When the rejection ratio (1 – β)/α turns evidence on its head, for those practicing in an error-statistical tribe (ii)



I’m about to hear Jim Berger give a keynote talk this afternoon at a FUSION conference I’m attending. The conference goal is to link Bayesian, frequentist and fiducial approaches: BFF.  (Program is here. See the blurb below [0]).  April 12 update below*. Berger always has novel and intriguing approaches to testing, so I was especially curious about the new measure.  It’s based on a 2016 paper by Bayarri, Benjamin, Berger, and Sellke (BBBS 2016): Rejection Odds and Rejection Ratios: A Proposal for Statistical Practice in Testing Hypotheses. They recommend:

that researchers should report what we call the ‘pre-experimental rejection ratio’ when presenting their experimental design and researchers should report what we call the ‘post-experimental rejection ratio’ (or Bayes factor) when presenting their experimental results.” (BBBS 2016)….

“The (pre-experimental) ‘rejection ratio’ Rpre , the ratio of statistical power to significance threshold (i.e., the ratio of the probability of rejecting under H1 and H0 respectively), is shown to capture the strength of evidence in the experiment for H1 over H0 .”

If you’re seeking a comparative probabilist measure, the ratio of power/size can look like a likelihood ratio in favor of the alternative. To a practicing member of an error statistical tribe, however, whether along the lines of N, P, or F (Neyman, Pearson or Fisher), things can look topsy turvy.

I’ll follow their example that gives an easy to grasp figure involving Normal testing with a point µ= 0 vs µ ≠0. I will follow them in letting H1 be a particular point alternative.
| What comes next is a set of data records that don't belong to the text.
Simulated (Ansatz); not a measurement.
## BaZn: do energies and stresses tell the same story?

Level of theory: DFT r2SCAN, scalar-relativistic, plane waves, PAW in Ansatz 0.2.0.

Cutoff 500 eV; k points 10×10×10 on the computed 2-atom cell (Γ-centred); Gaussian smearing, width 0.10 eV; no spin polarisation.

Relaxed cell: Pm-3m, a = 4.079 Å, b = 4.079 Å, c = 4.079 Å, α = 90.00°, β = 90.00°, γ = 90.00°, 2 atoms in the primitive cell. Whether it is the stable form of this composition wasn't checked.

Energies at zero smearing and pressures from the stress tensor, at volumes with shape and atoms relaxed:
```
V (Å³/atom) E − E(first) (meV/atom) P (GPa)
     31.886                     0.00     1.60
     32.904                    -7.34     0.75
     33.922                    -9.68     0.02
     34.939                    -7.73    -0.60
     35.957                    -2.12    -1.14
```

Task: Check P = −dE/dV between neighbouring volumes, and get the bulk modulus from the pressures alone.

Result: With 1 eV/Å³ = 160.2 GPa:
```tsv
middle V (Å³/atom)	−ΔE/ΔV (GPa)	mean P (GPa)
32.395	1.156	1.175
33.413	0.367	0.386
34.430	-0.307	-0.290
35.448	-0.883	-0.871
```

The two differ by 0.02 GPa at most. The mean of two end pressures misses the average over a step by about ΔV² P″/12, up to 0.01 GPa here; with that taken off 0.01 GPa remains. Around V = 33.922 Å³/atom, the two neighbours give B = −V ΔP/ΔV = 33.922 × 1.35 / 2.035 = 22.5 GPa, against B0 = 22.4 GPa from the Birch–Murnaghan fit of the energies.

Screen Shot 2016-04-10 at 8.25.34 PM

The red area is the probability of a Type 1 error, α. The Rejection ratio = (red area + blue area)/red area

Without any computations, we see that the further away one chooses the point value for H1 , dragging it to the right, the more blue area and hence the higher the rejection ratio (for a fixed α-level), hence the stronger the comparative impact of a statistically significant result, at least on this pre-data measure. But wait, this is at odds with N-P-F (Neyman-Pearson-Fisher) testing reasoning and confidence interval logic. (A related post is here.)

Consider two point alternatives: H1 , H1 . H’1: µ=µ’, H1:  µ=µ” where µ” exceeds µ’.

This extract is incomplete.